4.4. Comparative Experiments
For comprehensive benchmarking and to better verify the proposed KADL, our experimental design leverages diverse representative methods categorized as, (a) the empirical-based methods, i.e., NTCM, and ANTCM, (b) machine learning-based regressors, i.e., random forest (RF), (c) the state-of-the-art DL model, i.e., DNN, 1D convolutional neural network (1D CNN), and 1D CNN with Transformer, denoted as 1DCNNT, and (d) the proposed KADL.
To intuitively visualize the predictions of the KADL method, we synthesized the predicted values as clutter maps based on the spatial coordinates of CCs. Typically, a clutter map provides absolute values of the BC for all CCs within the study area and represents the information on how the radar backscatter varies in the spatial domain.
Figure 6 presents three samples (namely T1, T2, and T3) of the predicted results for different methods. It can be noted that these samples consist of 400 × 100 CCs, i.e., each CC represents a pixel and is denoted by a BC. In general, all these methods can reconstruct the discriminative features of the terrains. Specifically, the performance of NTCM, ANTCM, and DNN is slightly inferior to that of KADL, while RF, 1DCNN, and 1DCNNT achieve comparable results.

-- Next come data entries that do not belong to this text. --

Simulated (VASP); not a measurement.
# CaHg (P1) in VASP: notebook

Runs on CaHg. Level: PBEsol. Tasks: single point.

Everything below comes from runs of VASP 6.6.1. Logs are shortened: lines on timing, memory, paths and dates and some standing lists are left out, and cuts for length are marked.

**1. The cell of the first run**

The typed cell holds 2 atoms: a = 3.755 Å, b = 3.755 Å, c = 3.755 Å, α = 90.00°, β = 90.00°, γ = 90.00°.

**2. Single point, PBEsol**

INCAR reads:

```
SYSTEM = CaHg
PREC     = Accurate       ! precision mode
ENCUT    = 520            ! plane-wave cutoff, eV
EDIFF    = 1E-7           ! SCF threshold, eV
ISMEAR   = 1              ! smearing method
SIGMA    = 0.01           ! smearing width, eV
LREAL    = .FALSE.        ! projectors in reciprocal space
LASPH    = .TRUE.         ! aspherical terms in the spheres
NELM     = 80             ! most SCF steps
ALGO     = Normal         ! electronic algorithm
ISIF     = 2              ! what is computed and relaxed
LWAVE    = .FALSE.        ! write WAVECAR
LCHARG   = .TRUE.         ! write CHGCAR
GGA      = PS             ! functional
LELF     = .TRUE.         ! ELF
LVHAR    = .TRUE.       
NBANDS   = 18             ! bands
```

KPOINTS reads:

To quantitively estimate these observations, the error indices are computed and listed in
Table 7. From this table, it can be seen that, for all of these samples, empirical-based methods achieve the worst predicted results. For example, the RMSEs of NTCM and ANTCM for sample T3 reach the values of 7.86 dB, and 7.73 dB, respectively. Similarly, the MAPEs for this case reach the values of 18.2%, and 17.9%, respectively, which are higher than those of other methods. Compared to NTCM, although ANTCM exhibits some improvement in accuracy, their results still fall short of satisfactory levels, sufficiently demonstrating the limitations of traditional empirical-based models. Conversely, RF, 1DCNN, and 1DCNNT achieve a relatively better performance, compared to empirical-based methods. Regarding the RMSE, RF, 1DCNN, and 1DCNNT show considerable improvement for these three samples. Taking T1 as an example, the RMSE values of RF, 1DCNN, and 1DCNNT are 5.19 dB, 5.08 dB, and 4.92 dB, respectively, demonstrating the effectiveness of these intelligence algorithms. It also can be observed that, compared to RF and 1DCNN, 1DCNNT achieves slightly better results in terms of all these error indices, indicating the powerful feature extraction capabilities of transformers. As expected, KADL reliably surpasses the performance of all these comparative methods, including the standard DNN, the 1DCNN, and the more advanced 1DCNNT. This observation validates that the integration of KPM and KWF modules provides a distinct advantage over purely data-driven architectures. In addition, regarding the Bias, all these methods seem to overestimate the BC. This can be explained by the fact that the interaction between radar signal and land surface is highly complex, thus rendering the inadequate characterization by current models.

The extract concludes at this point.